Which messages to feed to Bayes?

Thu Feb 26 23:49:12 GMT 2004

At 05:08 PM 2/26/2004, Peter Bonivart wrote:
>If the score triggered the autolearn feature Bayes will not learn from
>the same message again. Look in bayes_seen, it's full of message id:s.
>
>So this feature already exists, just lower the threshold for autolearn
>if you want to, the default is 12. Put "bayes_auto_learn_threshold_spam
>8" or similar in spam.assassin.prefs.conf and it will do it for you

Not to be critical, but autolearn isn't a panacea.

Autolearning is helpful, but it won't learn every message that SA tags,
even if your autolearn and spam threshold scores are the same.
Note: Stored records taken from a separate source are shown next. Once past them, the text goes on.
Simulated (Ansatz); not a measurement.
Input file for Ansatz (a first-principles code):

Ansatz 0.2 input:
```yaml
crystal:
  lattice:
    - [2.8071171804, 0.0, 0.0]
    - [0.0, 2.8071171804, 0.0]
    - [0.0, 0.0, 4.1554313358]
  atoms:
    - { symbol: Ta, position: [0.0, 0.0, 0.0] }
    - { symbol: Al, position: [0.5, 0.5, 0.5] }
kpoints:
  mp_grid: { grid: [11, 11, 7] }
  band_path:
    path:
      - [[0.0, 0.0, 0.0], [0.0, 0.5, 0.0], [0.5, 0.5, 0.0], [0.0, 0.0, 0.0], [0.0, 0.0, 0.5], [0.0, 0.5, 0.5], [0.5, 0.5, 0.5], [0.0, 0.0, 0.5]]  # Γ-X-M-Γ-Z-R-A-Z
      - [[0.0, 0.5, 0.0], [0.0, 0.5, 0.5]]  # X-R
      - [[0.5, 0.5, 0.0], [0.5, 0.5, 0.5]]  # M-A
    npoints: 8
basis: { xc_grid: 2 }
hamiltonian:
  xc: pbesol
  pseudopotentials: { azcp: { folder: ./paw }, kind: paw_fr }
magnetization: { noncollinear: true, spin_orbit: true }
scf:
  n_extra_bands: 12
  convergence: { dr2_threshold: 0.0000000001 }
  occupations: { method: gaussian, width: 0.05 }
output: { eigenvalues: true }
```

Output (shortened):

Generally speaking it's quite hard to get the autolearner to learn a message.

All of the following conditions have to be true to learn as spam:

                 1) Calculating  without AWL, white/blacklists, or bayes,
and using a non-bayes scoreset the score must be greater than
bayes_auto_learn_threshold_spam.
                 2) The header rules must total at least 3.0 in score
                 3) The body rules must total at least 3.0 in score
                 4) The existing bayes score must not be strongly non-spam
in nature.
                 5) The opportunistic one-try attempt at locking the bayes
database must succeed. (ie: nothing else can be updating bayes at the same
time)

I wouldn't auto-feed all tagged mail back to SA for training.. but I would
definitely still do manual training, and I would include tagged spam in my
training.

As you've mentioned sa-learn already has the feature of not re-learning the
same message, so you're not wasting much CPU time for SA to decide it's
already seen a given message ID and move on without learning it. That
feature isn't a reason to avoid training..

Using a mailbox of 205 messages, all tagged by SA. 108 of them were over 15
in score, 97 of them under 15 in score but over 5.

         110 of the 205 were learnable by sa-learn.

I'll admit I'm using the default threshold of 12.. but that autolearned
less than half of these messages. It didn't even autolearn all the
high-scoring messages.